Next, conda env export > environment-exact.yml was used to create the file, and the following lines were added under the dependencies section.

  - pip:
    - git+git://github.com/leeping/forcebalance.git@5b3a65d
  1. The development version of ForceBalance may be installed manually as follows:
conda install numpy scipy networkx lxml
conda install -c omnia pymbar
git clone https://github.com/leeping/forcebalance.git
git checkout 5b3a65d
python setup.py install
  1. The environment-simple.yml file was created manually by pruning environment-exact.yml.

Step 3. Install and usage of Work Queue from CCTools (Optional)

3.1. Installation of Work Queue

ForceBalance provides an option to use Work Queue for distributed calculations. Work Queue is a distributed computing library that is developed by the Cooperative Computing Lab at Notre Dame; its documentation can be found here.

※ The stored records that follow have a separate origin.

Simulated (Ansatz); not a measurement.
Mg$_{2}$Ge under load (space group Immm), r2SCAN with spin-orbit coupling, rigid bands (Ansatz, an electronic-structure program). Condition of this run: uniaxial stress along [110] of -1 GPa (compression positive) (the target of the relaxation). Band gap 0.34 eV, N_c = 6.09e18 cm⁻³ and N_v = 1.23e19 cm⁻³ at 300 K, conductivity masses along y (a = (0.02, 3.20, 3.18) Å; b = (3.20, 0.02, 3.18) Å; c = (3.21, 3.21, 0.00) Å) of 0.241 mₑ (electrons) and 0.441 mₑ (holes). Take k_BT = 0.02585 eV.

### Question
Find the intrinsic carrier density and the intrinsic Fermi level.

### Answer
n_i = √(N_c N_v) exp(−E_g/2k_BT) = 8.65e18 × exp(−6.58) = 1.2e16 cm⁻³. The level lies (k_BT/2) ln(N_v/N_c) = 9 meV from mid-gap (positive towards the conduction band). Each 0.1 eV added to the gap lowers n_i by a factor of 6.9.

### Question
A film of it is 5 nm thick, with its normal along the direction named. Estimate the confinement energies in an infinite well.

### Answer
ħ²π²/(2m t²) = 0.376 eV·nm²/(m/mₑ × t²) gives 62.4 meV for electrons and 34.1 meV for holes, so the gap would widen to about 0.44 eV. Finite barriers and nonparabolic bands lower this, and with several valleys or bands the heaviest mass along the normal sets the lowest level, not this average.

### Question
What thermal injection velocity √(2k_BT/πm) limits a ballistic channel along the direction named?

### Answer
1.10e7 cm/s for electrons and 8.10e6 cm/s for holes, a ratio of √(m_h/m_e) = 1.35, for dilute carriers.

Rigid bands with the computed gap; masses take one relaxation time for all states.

Here’s a brief introduction of Work Queue extracted from the linked manual:

“...Work queue is a framework for building large scale master-worker applications.
Using the Work Queue library, you create a custom master program that defines and
submits a large number of small tasks. Each task is distributed to a remote worker
process which executes it and returns the results. As results are created, the
master may generate more tasks to be executed...”

A handy bash script written for an automatic compilation of CCTools can be found here. This script will download, compile, and install the executables to $HOME/opt/cctools/<version> and create a symlink to $HOME/opt/cctools/current, and also install the Python binding into your current Python environment. To use this script:

wget https://raw.githubusercontent.com/lpwgroup/torsiondrive/master/devtools/travis-ci/install-cctools.sh
bash install-cctools.sh

3.2. Brief introduction of how to use Work Queue in ForceBalance

(a) Run ForceBalance with the work_queue option and provide a port number. In the input file (e.g. optimize.in) of ForceBalance, we have the following lines in the $options block:

wq_port <port number>
asynchronous True 

The port number should be a high four-digit number (for example, 9571).

In each $target block, we use this keyword to specify the remote evaluation of the target.:

remote 1

Then running ForceBalance

ForceBalance optimize.in

will enter a “host” mode that waits for worker connections. You can see a line like this printed on the bottom of the screen every few seconds:

<time> : 0/0 workers busy; 0/2018 jobs complete

(b) Launch worker process in remote nodes and connect to host. On a remote machine, first repeat above steps 1-3 to create an identical environment. Make sure that the correct environment variables are set, including the Conda environment. Start a worker process by running the following:

~/opt/cctools/current/bin/work_queue_worker -t 800000 <host_address> <port number>

The <host_address> can be IP address or host domain name of the host machine. The <port number> should be consistent with what you specified in the input file. -t 800000 option tells the worker to not shut down when host connection is lost. To print all debug information you can add -d all to the command.

If successfully connected, you will see your host ForceBalance program start printing a non-zero number of workers connected. To monitor the currently connected workers, you can also use this command on the host machine:

~/opt/cctools/current/bin/work_queue_status <host_address> <port number> -W

3.3. Troubleshooting common Work Queue issues

Here we list the potential issues that may be encountered when running distributed ForceBalance calculations and how to resolve them. We will continually add to this list over time.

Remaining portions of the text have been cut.